What is the Point of Being a Christian?

I just finished reading a book by Timothy Radcliffe, OP, with that provocative title.   At one level, it is possible to answer the question by saying that there doesn’t have to be a point to being Christian.  If one believes in the truth of Christianity, one is a Christian simply because there is no other way to be.  There doesn’t have to be any other reason.  As Radcliffe notes in his Introduction, “If Christianity is true, then it does not have a point other than to point to God who is the point of everything…The point of any religion is to point to God who is the point of everything.”

At another level, however, the question asks something that is very important.  Radcliffe observes, “These truths to which we adhere must have some consequences in one’s life…If the truths of Christian teaching do not have any effects on one’s life, any fruit, then what sort of truths would they be?  If God is the point of everything, then being religious, being pointed toward God as one’s ultimate goal, must show itself somehow in one’s life.”

So to ask: what is the point of being a Christian really asks (to put it in personal terms): what difference does your being a Christian make in your life and the life of the world?  And that is a question that each Christian needs to answer.

There are many ways one could answer that question.  For Radcliffe, a significant part of the answer has to do with hope.  What Christians have to offer the world, Radcliffe believes, is hope, “hope stripped of its secular crutches, new and fresh and desirable.”  We Christians may not have quick answers to some of the world’s most difficult problems, but we have a story of the future, a future of the triumph of good over evil, of the coming of the Kingdom and the end of death and suffering.  As Radcliffe notes, “If we are able to find ways to live and share our Christian hope, then we shall offer something for which the world is thirsting.”

2 thoughts on “What is the Point of Being a Christian?

  1. I’ve often asked myself the same question… why? and then I come to somewhat the same conclusion: I believe, and I have no other choice. But, still, why? What does it do for me and the world? Accepting God’s love (especially in the form of the Risen Christ) sets me free to be what I am meant to be. It gives me a way to get beyond myself and share in the creation of the world around us. And, I believe, to help to leave the place and people in it, better than I found it/them.

  2. I think that what we have to offer is a very unique kind of love — a love that does not come from us, but which we participate in because we are chosen by God through Jesus Christ. As St. John writes, “We love, because He first loved us.” 1 John 4:19 (RSV). God loves us, and because of that we can share that love with others.

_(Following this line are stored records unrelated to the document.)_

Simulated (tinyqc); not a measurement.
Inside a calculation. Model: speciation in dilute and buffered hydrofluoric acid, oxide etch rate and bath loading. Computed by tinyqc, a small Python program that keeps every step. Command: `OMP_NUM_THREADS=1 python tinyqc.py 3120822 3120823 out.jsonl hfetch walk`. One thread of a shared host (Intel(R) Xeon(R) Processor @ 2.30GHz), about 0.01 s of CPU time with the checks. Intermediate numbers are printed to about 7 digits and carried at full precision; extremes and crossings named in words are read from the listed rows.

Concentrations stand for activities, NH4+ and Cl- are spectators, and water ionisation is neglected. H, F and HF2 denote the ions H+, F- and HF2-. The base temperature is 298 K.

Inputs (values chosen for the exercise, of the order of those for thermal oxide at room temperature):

    Our hope — the grand and wonderful hope we have in the resurrection — is powerful precisely because of God’s love. So is our faith. So, at the end of the day, God’s love is at the center of everything.

    So, I think that the point of being a Christian is to receive God’s love through Jesus Christ and to share the fruit of that love with others. And that means having faith in God, having hope for the future through Jesus Christ, and sharing the love that God has shown to us with others.

    “So, faith, hope, love abide, these three; but the greatest of these is love.” St. Paul, 1 Cor. 13:13 (RSV).